Monday, March 7, 2011



Angela Thirkell is best known for her Barsetshire comedy of manners novels, but these two books are diversions from that form.  THREE HOUSES, published in 1931, precedes her other books, and is not a novel but a memoir of her childhood. As such it is charming, and especially interesting as her grandfather was the artist Edward Burne-Jones, her cousin Rudyard Kipling. Her family spent Sunday afternoons at her Burne-Jones grandparents' home in Fulham, London (now West Kensington) and extended visits in the summer and holidays at their home in Rottingdean, opposite which Rudyard Kipling lived with his three young children, one of them Angela's playmate. Her stories of the family and the times (she was born in 1890) create an era already disappeared by the time of her writing in the 1930. There is much humor, both eccentricities of character (she describes one of the family, a Mrs. Ridsdale as: "A person of immense character. Was it not she who invented and carried out the questionnaire for Kipling-hunters? 'Can you tell me where Rudyard Kipling lives?' the tourist would ask. Mrs. Ridsdale would stop and fix him, or her, with her shrewd eye, saying 'Have you read anything of his?' Very often the answer was No, when Mrs. Ridsdale would remark, 'Then I won't tell you.'} and of machines (the Kiplings had a motor car which "didn't like starting and when it had started it didn't want to stop, except halfway up a hill, and it perpetually ran dry on the tops of lovely downs miles away from even a dew-pond.")

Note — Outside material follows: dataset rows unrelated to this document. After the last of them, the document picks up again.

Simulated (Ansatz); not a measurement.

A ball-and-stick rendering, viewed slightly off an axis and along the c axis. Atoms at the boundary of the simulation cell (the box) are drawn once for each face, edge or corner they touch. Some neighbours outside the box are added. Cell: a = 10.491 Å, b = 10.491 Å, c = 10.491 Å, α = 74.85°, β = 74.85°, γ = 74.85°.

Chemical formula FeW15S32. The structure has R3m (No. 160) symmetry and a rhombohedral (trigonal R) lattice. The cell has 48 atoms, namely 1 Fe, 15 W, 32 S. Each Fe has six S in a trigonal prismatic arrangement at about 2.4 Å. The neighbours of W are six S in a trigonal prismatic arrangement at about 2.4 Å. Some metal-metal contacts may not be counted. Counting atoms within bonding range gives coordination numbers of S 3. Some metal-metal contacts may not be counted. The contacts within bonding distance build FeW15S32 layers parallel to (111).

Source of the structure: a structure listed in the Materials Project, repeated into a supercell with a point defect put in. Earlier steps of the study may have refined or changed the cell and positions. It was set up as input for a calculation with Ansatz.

CORONATION SUMMER written in 1937 is a comedy of manners novel in Jane Austen mode set at the time of Queen Victoria's coronation, complete with lithographs from the era. It is a short novel, 169 pages, but creates a lively picture of the times. Two romances come to happy fruition despite the follies of parents. As the young lady narrator expresses it: "...parents are created to distress us..." Truly light reading, but with some education on British history thrown in.